Vibration suppression has been utilized in precision motion systems for decades. As it relates to precision motion systems, various forms of vibration isolation are used to eliminate the effects of external vibrations or resonant frequencies in the construction that can be excited by the motion system. Precision motion systems have typically utilized vibration suppression ‘pads’ or damping materials, air isolation tables, or even forms of servo control, through a narrow band pass filter and series of calculations. All of these methods add to the system cost and can have limits in their functionality, particularly as it relates to precision motion systems.
Product Focus: Leveraging the B2 Mode
Nanomotion’s core motor technology is based on an L1 / B2 excitation of a piezo crystal, at a resonant frequency, to generate an elliptical motion at the ceramic tip. In addition to this ultrasonic standing wave, THE SAME MOTOR can be used in a B2 mode only, generating the ability for suppressing vibrations from the sub-nanometer level to several hundred nanometers.
The “DC Mode” within Nanomotion’s product line allows the seamless switching between an ultrasonic mode and a bending mode. The bending mode leverages standard piezo actuator principles, with sub-nanometer resolution and the ability to operate over +/-300nm, up to 1kHz.
Utilizing a 30 picometer encoder resolution designed into a precision linear stage from Nanomotion, we have demonstrated 0.1nm position stability, at the encoder, without temperature or vibration control. Click on the graph to view larger image.
This graph represents the same axis shows a 78nm disturbance, seen on the encoder and a point where vibration suppression is turned on. The vibration suppression brings the axis to a stable position within 6nm, eliminating the impact of the vibration.

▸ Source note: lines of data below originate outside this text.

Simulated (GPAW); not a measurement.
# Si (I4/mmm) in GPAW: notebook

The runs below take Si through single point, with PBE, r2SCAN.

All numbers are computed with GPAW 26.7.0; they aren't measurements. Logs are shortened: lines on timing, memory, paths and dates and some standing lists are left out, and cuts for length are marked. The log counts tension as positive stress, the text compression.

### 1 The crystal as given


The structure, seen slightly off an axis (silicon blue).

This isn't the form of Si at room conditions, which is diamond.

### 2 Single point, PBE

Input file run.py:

The multi-function capability, designed into a single axis can eliminate the need for cumbersome external vibration suppression. As motion systems strive to meet the performance demands of the next generation of semiconductor tools or face the challenges of vibration from airborne optronic systems, the ability to utilize the dual modes designed into the same axis, provides unmatched performance, improving precision and system reliability.